Lace types

Lace types

Duchess lace, or Duchesse lace, was produced in Belgium (and in particular in Brussels and Bruges) from about the mid-nineteenth century onwards. In general it was regarded as a cheaper version of 'true' Brussels lace. It is a form of bobbin lace. The bold motifs are joined by thin bars (brides). It is reportedly named after Marie-Henriette, duchess of Brabant.

Ghent lace is a form of bobbin lace, very similar to Valenciennes lace. WV

Gros Point de Venice, or simply Point de Venice, is a type of needlepoint lace produced in Venice from the seventeenth century. It is characterised by its floral patterns and other floral motifs set in relief, hence its other name, 'Gros' Point de Venice. Venetican lace is often described as the origin of many types of French lace, as for instance Point de France and Point de Sedan.

Guipure lace is a form of bobbin lace, whereby the patterns are connected with bars or plaits, and not with a mesh or net. The patterns, placed closely together, used to be outlined with a thicker thread (gimp). Guipure lace has an almost three-dimensional, raised appearance. It is nowadays also often known as Venetian lace.

Hollie point (or holy point) is a form of flat needlepoint lace with rows of hollie stitches: knotted buttonhole stitches worked over horizontal, stretched threads. Hollie point was popular in England from the seventeenth to the early nineteenth centuries.

Irish crochet or Irish crochet lace was developed in Ireland in the mid-nineteenth century. It imitates Venetian point laces. It includes separately crocheted motifs, which are brought together and provisionally basted to a ground before being joined with chains and picots, after which the ground is removed.
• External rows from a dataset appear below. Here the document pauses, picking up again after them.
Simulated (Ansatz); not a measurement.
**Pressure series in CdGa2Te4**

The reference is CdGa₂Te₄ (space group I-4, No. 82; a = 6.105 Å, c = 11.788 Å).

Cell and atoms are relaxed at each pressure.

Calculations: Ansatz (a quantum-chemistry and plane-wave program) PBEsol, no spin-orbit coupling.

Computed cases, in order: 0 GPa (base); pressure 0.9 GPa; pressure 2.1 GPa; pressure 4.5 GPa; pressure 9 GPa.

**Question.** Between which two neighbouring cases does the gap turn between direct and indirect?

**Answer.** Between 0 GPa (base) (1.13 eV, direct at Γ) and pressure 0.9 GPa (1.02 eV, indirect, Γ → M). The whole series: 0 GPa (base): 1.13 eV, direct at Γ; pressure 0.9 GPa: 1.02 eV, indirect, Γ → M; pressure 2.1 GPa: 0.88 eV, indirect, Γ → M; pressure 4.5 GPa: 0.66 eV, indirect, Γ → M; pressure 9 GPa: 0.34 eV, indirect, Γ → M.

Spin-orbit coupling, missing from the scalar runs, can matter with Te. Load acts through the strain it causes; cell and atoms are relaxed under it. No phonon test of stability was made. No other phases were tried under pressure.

The production of Irish lace was promoted at the end of the nineteenth century by the Donegal Industrial Fund. This fund was established in 1883 by Alice and Ernest Hart, who wanted to help the destitute of Donegal by offering local women training in weaving, lace making and embroidery.

Kells lace was started up and organised by Emma Colston (c. 1796-1877, neé Hubbert) and her husband, Henry Colston (c. 1798-1856). Kells lace was named after the town of Kells in County Meath, Ireland, where Emma Colston's business was established.

Kenmare lace is a needlepoint lace, which was developed after the Poor Clare Nuns had founded a convent in Kenmare, Ireland, in 1861. They also established a school to train the local women to learn a craft to make a bit of extra money. They were taught embroidery, woodcarving and leatherwork. They also developed and made lace, which they sold to wealthy tourists.

The Italian word lacis is used in different ways: (a) as a general term that is often translated as ‘network',  and according to some authors this includes interlaced, knotted or woven forms of decorated net; (b) as a specific form of network that uses a woven net with square meshes. This more specific meaning of the word is used for TRC Needles. It can be described as a form of embroidered lace.

Lefkara lace, also known as Lefkaritika and Lefkaritika lace, is a form of pulled thread embroidery with satin stitch details. It is often classed as a form of embroidered lace. Lefkaritika lace originally comes from the village of Lefkara, Cyprus, and is locally called tayiadha (compare Italian punto tagliato).

Lier (Lierre) lace is a form of embroidered net lace produced in the nineteenth and twentieth centuries in the northern Belgian town of Lier. One story says that around 1825, a Mr. Timmermans married Miss De Keersmaeker, who ran a lace school in Lier. Together they developed a form of embroidered lace that used a tambour hook rather than a needle to decorate cotton bobbinet.

Limerick lace is a form of embroidered net lace from Ireland. The technique uses machine-made net and was introduced to Limerick in 1829 by Charles Walker (d. 1842). He brought over twenty girls from Coggeshall, Essex (England) to set up a lace-making school.

Limerick run lace is a form of embroidered net lace. It uses a machine-made net (tulle) and a running stitch for decoration. It can be classed as a form of needlerun. It allegedly originated in Nottingham. It is very similar to Kells lace

Limerick tambour lace is a form of embroidered net lace, made with a machine-made net (tulle) and using chain stitch and a tambour hook for decoration. It should not be confused with Limerick run lace. It was made in Limerick, Ireland, from about 1829, when Mr Charles Walker set up a lace manufacturing business.

Madeira lace is a type of bobbin lace originally worked by nuns and their pupils on the island of Madeira. This type of bobbin lace was regarded as a coarse copy of Maltese, Mechlin and torchon lace forms.